Performance assessment of drone-based photogrammetry coupled with machine-learning for the estimation of hail size distributions on the ground

Hail-producing thunderstorm are extreme weather phenomena that can have devastating impacts on the environment, agriculture and infrastructure, leading to large financial losses. Remote sensing techniques such as dual-polarimetric weather radar are the state-of-the-art for observing hail over large areas, but don’t necessarily represent conditions on the ground.

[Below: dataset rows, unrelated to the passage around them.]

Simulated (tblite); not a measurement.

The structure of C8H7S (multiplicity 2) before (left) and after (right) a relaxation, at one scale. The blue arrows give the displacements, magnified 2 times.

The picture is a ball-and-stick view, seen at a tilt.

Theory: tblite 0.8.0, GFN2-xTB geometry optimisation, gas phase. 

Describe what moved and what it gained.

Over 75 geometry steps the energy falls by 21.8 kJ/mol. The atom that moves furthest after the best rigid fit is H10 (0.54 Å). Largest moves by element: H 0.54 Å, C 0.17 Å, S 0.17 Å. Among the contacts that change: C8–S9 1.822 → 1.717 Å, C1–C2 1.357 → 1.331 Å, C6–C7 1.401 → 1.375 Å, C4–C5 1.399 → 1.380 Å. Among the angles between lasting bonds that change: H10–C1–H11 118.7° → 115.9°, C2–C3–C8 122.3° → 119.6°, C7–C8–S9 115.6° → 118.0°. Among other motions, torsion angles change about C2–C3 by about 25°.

To verify weather radar-based products, current ground-based observations provide valuable information but exhibit various limitations: Crowd-sourced reports provide information over widespread areas, but only indicate the size of the largest hail stones and are biased towards populated areas, while automatic hail sensors and hailpads provide hail size distribution (HSD), based only on small observational areas of <1m², implying that only a partial HSD is retrieved. Drone-based hail photogrammetry can help to close this observational gap by sampling thousands of hailstones within a hail core across large areas of hundreds of square-meters at high resolution. Combining the approaches of previous studies, images captured during a drone flight are combined into a rectified image (orthophoto), from which hailstones are detected and their sizes are estimated using machine-learning models for object detection and image segmentation.

To assess the uncertainty of the hail size distribution retrievals from machine-learning models, we set up experiments on different grass surfaces using synthetic hail objects with a well-defined ground truth in terms of size and number. The results of the experiments are compared to drone-based HSD retrievals of a real hail event, which occurred in 2022 in Locarno, Switzerland. In the experimental setup and the real event, 98% of the synthetic hail objects and 81% of hailstones were correctly detected. Overall, the estimated size is in good agreement with the real size of the synthetic hail objects and only slight underestimations of the detected objects could be found. Across all different size classes, the underestimation is around -0.75mm for both synthetic hail and hailstones. The high performance in detection and size estimation, coupled with large sampling areas allow us to estimate representative HSDs on the ground under favorable conditions, but due to its time-intensive and challenging data collection process, it is best coupled with other measurement methods. In combination, a reliable ground dataset can be created to validate radar estimates and potentially improve forecasting of hail events. Additionally, we present past experiences of using drone-based hail photogrammetry and ongoing improvements of the method to extend its application in the field under challenging conditions.